NEW YORK (TheStreet) -- Uber China has been acquired by Chinese competitor Didi, which has helped Uber cut many expenses and boost its available resources which has investors wondering if an IPO is in the company's future, Fox Business Network's Liz Claman reported on "Countdown to the Closing Bell with Liz Claman" Wednesday.

The agreement between Uber and Didi gives Uber a 20% stake in Didi, while Didi owns all of Uber China's assets and will invest $1 billion in Uber.

Uber's estimated value is about $68 billion and investors are curious if the deal would clear up and strengthen Uber's balance sheet, Fox Business Network's Adam Shapiro reported.

Uber wants to wait as long as possible before going public and the company is able to generate large amounts of money privately, Shapiro said, citing Uber CEO Travis Kalanick. 

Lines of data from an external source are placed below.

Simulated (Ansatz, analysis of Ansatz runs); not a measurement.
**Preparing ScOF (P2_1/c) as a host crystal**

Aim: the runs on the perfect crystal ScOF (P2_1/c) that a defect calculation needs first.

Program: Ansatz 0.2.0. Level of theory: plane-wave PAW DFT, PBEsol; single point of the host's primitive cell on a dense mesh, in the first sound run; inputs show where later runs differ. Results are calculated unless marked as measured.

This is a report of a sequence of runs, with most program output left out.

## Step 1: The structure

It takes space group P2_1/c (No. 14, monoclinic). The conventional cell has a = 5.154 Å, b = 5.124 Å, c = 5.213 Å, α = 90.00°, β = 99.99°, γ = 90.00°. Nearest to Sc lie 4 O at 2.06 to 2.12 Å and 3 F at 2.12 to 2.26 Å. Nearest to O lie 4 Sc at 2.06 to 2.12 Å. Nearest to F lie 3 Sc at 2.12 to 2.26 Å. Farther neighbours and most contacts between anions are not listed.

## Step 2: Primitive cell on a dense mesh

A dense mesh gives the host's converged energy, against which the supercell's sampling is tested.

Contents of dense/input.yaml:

The company is flourishing in Saudia Arabia, where the government just invested $3.5 billion into the company that is expanding in the Middle East, he explained.

The company operates in 500 cities around the world and has raised $12.9 billion since it began in 2009.

"Of course we would like to see an IPO, but what I would personally want is Travis and the other key people running this company to continue to do what is right for Uber and to go public when they feel the time is right," investor Adam Leber told Shapiro.